Mime-Version: 1.0 (Mac OS X Mail 13.4 \(3608.120.23.2.4\))
From: Jeffrey Haas <jhaas@pfrc.org>
In-Reply-To: <CANJ8pZ_02njLOJxJPAW4vT3q0EPGB6WY1ZGemQpfiXNMhadb6A@mail.gmail.com>
Date: Thu, 17 Dec 2020 09:34:30 -0500
Cc: Job Snijders <job@sobornost.net>, idr@ietf.org
Message-Id: <6C03CB89-E307-4803-90B1-A817D0AE16B8@pfrc.org>
References: <CANJ8pZ_02njLOJxJPAW4vT3q0EPGB6WY1ZGemQpfiXNMhadb6A@mail.gmail.com>
To: Enke Chen <enchen@paloaltonetworks.com>
X-Mailer: Apple Mail (2.3608.120.23.2.4)
Archived-At: <https://mailarchive.ietf.org/arch/msg/idr/I0-pImSnqYNoSsKUcmQqPy3vEuU>
Subject: Re: [Idr] TCP & BGP: Some don't send terminate BGP when holdtimer expired, because TCP recv window is 0
X-BeenThere: idr@ietf.org
X-Mailman-Version: 2.1.29
Precedence: list
List-Id: Inter-Domain Routing <idr.ietf.org>
List-Unsubscribe: <https://www.ietf.org/mailman/options/idr>, <mailto:idr-request@ietf.org?subject=unsubscribe>
List-Archive: <https://mailarchive.ietf.org/arch/browse/idr/>
List-Post: <mailto:idr@ietf.org>
List-Help: <mailto:idr-request@ietf.org?subject=help>
List-Subscribe: <https://www.ietf.org/mailman/listinfo/idr>, <mailto:idr-request@ietf.org?subject=subscribe>
X-List-Received-Date: Thu, 17 Dec 2020 14:34:31 -0000

Enke,

Indirectly you are pointing out that an application at the end of a socket is loosely coupled to the TCP state of a session, at best.

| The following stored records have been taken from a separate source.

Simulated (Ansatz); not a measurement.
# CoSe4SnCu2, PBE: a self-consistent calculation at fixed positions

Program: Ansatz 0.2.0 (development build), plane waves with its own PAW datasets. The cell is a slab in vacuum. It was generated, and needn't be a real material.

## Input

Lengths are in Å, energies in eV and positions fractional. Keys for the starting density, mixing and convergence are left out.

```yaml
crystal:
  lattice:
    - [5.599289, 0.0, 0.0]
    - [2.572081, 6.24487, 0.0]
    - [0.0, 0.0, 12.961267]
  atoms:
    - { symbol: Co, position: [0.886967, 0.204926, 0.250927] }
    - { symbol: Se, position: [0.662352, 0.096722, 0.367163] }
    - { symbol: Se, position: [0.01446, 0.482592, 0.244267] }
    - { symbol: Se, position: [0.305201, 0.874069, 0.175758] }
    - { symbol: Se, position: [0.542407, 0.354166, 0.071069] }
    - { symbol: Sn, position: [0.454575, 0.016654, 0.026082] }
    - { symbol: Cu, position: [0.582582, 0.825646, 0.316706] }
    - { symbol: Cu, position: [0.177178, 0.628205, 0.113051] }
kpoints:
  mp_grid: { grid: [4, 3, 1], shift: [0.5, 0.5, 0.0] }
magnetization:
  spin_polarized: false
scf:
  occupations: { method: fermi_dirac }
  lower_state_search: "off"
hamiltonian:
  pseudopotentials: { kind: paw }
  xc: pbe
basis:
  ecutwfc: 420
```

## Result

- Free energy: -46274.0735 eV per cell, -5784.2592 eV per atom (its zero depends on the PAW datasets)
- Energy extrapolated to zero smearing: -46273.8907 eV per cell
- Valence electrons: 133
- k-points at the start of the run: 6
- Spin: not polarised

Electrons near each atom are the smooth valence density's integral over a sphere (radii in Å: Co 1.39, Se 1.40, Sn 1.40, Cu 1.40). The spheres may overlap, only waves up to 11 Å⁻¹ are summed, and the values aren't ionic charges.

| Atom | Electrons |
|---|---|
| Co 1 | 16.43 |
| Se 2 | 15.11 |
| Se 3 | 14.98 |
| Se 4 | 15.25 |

This loose coupling gets even messier when you're on a "real" router with staged host paths, NSR features, etc.

For daemons that are roughly Unix, the usual pattern is likely "if your socket is blocked for the requisite period of time, peek into the TCP state, then decide whether to abruptly hangup or not".

The scenarios we've discussed haven't even gotten into the esoteric problems such as SOME types of TCP/IP packets might get through, but not others.  Two ready examples from my career include bugs in TCP-MD5 where a specific bit of data was mis-signed and wedged the TCP window, and a particular network I dealt with that IP checksumming issues that caused long-lived TCP sessions to die in it.  Another many of us have seen is path MTU discovery hiccups that result in wedged sessions.  

Middleboxes of all sorts, including security THINGs, only make this stuff worse.

-- Jeff

> On Dec 16, 2020, at 9:40 PM, Enke Chen <enchen@paloaltonetworks.com> wrote:
> 
> Regarding the patch for openBGPD pointed out by Job, I do not think it would work. When the TCP rcv window from the remote is 0, the BGP keepalive can still be queued to the socket buffer. It can take a long time for the socket buffer to be filled up by BGP keepalives.
> 
> It seems that the TCP_USER_TIMEOUT option can be used for the persistent zero-size window issue.  The timeout value could be multiples of the holdtimer (with min and max adjustments), perhaps somewhere around 5 or 6 minutes.
> 
>